During this election year, J.D. Vance’s book Hillbilly Elegy has been received as providing insight about Appalachian people. With some solidarity they supported Presidential candidate Donald Trump during the primary season. In the blog amendoon we have discussed Appalachian heritage. One article “Encrypted Appalachian” documents my own family’s travel from Southeastern Tennessee to California in the early 20th Century.
“Encrypted Appalachian” considers values that support resilient actions. The essay also observes Appalachian cultural actions do not appear to advance transformational educational opportunities. This is similar to the engaging story presented by Mr. Vance in Hillbilly Elegy. He presents a heritage and a daily existence full of violence and alienation. He overcomes it by perseverance, intelligence, Marine service, prodigious college academic performance, support by strong women, and a Yale Law Degree.
Culturally, many Appalachians have sought a better life. Often they have not been agile enough to overcome economic displacement from industrial change. They have remained tethered to their mountain life-style. As J.D. Vance documents incidents of substance abuse and strong personalities predominate. In the older Appalachians there is often a strong individuality but basic decency.
I have always tried to advance pride in hillbilly ancestry to my children. They are all upwardly mobile and most of them seem to manifest little interest in their Polk County, Tennessee history. They loved their grandfather who was born in Tennessee, but who lived most of his life in Central California. His lifestyle exhibited so many Appalachian characteristics and he personified Appalachian values such as independence, self-reliance, pride, familism, love of place, and patriotism. These values came from a powerful historical context, which was the migration of the Scots Irish and other Protestant groups into the mountains of Southeast America.
I have come to learn that my father was exemplary of a historical tradition that began in America when his Scot (Campbell) and Huguenot (Bodine) ancestors moved from New Jersey to Virginia and then onto Tennessee in the 18th and 19th Century. The journey of the Scots Irish is well documented in an online video the Appalachian people.
The context for this was described by Theodore Roosevelt in his work The Winning of the West.
‘The Presbyterian Irish were themselves already a mixed people. Though mainly descended from Scotch ancestors—who came originally from both lowlands and highlands, from among both the Scotch Saxons and the Scotch Celts,—many of them were of English, a few of French Huguenot, and quite a number of true old Milesian Irish extraction. They were the Protestants of the Protestants; they detested and despised the Catholics, whom their ancestors had conquered, and regarded the Episcopalians by whom they themselves had been oppressed, with a more sullen, but scarcely less intense, hatred. They were a truculent and obstinate people, and gloried in the warlike renown of their forefathers, the men who had followed Cromwell, and who had shared in the defence of Derry and in the victories of the Boyne and Aughrim.’” Michael Cullinane, “Roosevelt in the Strangest Places”, http://blog.theodoreroosevelt.org/roosevelt-in-the-strangest-places/, March 24, 2014.

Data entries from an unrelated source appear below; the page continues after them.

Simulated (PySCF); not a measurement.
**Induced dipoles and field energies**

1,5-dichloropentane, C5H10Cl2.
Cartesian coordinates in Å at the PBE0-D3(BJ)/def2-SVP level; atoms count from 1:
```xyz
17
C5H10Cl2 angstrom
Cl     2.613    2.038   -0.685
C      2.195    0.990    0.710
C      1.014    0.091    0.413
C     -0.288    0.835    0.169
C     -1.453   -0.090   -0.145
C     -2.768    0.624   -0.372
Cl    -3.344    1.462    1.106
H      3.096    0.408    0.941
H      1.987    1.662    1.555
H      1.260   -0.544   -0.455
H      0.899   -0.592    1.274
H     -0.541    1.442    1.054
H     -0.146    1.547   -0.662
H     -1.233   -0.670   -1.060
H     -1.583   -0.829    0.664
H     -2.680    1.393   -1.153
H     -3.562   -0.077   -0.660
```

Though for his time President Roosevelt was precocious on racial issues dining at the White House with Booker T. Washington in 1901, he nevertheless retained strong opinions about the qualities of races and “people”. (For the complexity and contradictions of Theodore Roosevelt’s views see Edmund Morris, Theodore Rex, pp 52 – 58).
Theodore Roosevelt could see both stubbornness and the ferocity in the mountain people. Possibly because of these qualities and historically a larger cultural presumptive focus on them, they were for many years lost to the view of the common American culture. If seen at all, they were the stereotypes of the movie Deliverance and the cartoon Li’l Abner. These diminishing and two-dimensional presentations did nothing to recognize the hearty and resilient qualities of a mountain people.
J.D. Vance’s book presented a compelling and personal story about hillbilly communities, largely in Ohio and Kentucky. It partially explains their current position as a constituency in the American election. The New York Times’ columnist David Brooks captured this in his column “The Revolt of the Masses”.
http://www.nytimes.com/2016/06/28/opinion/revolt-of-the-masses.html?emc=eta1&_r=0 I provided a context for it in my essay, “Rubes, Barbarians and the TVA” http://amendoon.net/rubes-barbarians-and-the-tva/
Appalachian groups have been relatively ineffective in advancing their priorities through public forums. This may be inherent in their lifestyle which is characteristically remote and independent. I am not aware of an established movement that achieves the visibility through public dialogue to advance hillbilly achievements and progress to the general American public. I am not aware of a prominent network of hillbilly anti-defamation and political groups that interact with the media, state and federal entities and non-profits to develop programs advancing hillbilly people. Some publicity from Mr. Vance’s book may help the cause, but it will not directly advance the success of the hillbilly people over more than a media moment.
Resilient actions to advance these people are the behavior of individuals or closely associated groups. The hillbilly’s five minutes of fame from Mr. Vance will not necessarily support a stubborn eye on the prize and effective cultural consolidation and leadership. Their most pressing need is to address the “moral and cultural crisis” in their communities. The Federalist makes the point that this pressing need is aggravated by government transfer payments and the lack of mobility among many Appalachian people. The challenge to hillbilly people is both addressing the immediate crisis of their cultural group and simultaneously developing and improving their prospects as a people.
I admire Appalachians and hope that their recent publicity may lead to national recognition and possible interest towards solutions for the conditions that afflict them. This will require inspired leadership and concerted organization effort. It will require networked solidarity based upon a compelling prize that addresses America’s willingness to dismiss and denigrate hillbilly people. I am hoping Mr. Vance has an interest in this role because he is intelligent and potentially an effective leader and spokesperson.